After you retire you don’t have the pool of people you meet through work or your trade. It gets more difficult to find shared interests.
Some people are your dining friends. What you have in common is that you like to eat similar things. We have steak friends, pizza friends and a very small group of adventurous friends (the beloved husband and I are barely in that group ourselves).
Some friends are there when you initiate but never reciprocate.
I have my exercise buddies but it’s limited to the time at the gym. We don’t have other stuff in common (not joining any knitting group – no offense to anyone who is in one but I have two left needles).
Finding traveling friends is difficult. People have health stuff. Some of it is minor some isn’t. You have to match up interests and health issues (or maybe there’s an app for that!).
Old friends die and spouses move or move on without you. Older friends become family centered – more so than they were 20 years ago when the kids were in college and there were no grandkids. More time for them, less time for you.
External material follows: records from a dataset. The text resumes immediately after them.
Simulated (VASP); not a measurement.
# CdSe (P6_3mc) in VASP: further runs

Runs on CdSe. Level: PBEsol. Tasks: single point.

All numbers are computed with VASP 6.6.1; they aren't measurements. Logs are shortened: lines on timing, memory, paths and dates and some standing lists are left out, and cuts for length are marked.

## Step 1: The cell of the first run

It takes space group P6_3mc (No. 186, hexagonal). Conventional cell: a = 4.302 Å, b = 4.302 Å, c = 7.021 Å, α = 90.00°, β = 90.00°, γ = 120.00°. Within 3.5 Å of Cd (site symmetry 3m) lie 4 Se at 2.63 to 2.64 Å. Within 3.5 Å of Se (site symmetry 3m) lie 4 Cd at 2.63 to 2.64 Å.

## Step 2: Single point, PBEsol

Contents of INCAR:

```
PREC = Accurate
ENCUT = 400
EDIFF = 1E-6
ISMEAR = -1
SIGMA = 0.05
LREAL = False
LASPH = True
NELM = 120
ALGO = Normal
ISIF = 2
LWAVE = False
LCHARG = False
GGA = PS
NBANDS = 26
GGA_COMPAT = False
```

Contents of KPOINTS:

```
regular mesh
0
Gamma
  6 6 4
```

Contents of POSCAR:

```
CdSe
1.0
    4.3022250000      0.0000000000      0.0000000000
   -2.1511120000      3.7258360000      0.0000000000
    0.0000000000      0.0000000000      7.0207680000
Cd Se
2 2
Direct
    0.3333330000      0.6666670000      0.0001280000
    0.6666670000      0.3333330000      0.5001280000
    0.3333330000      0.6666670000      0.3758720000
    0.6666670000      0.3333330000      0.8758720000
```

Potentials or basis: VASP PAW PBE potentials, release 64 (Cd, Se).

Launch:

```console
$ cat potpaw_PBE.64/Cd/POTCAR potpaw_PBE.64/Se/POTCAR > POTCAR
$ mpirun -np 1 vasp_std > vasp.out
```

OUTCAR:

When my mother was older, she lamented that most of her friends were gone. She had one good friend who was slightly ditzy. They shared some interesting experiences until my mother needed to be on an oxygen machine. In those days oxygen machines were not portable but the size of an ottoman. That ended the bus and airplane trips. It did not stop short day trips. (She could be without it for a while.)
When I asked her when her “good old days” were, she always said when my Dad was alive and the kids were young. I know she had many good times after my Dad’s death but perhaps they didn’t measure up.
I always hope that the good old days are now because tomorrow may bring more health issues or deaths or whatever.
How do you find besties now (post children and post work)?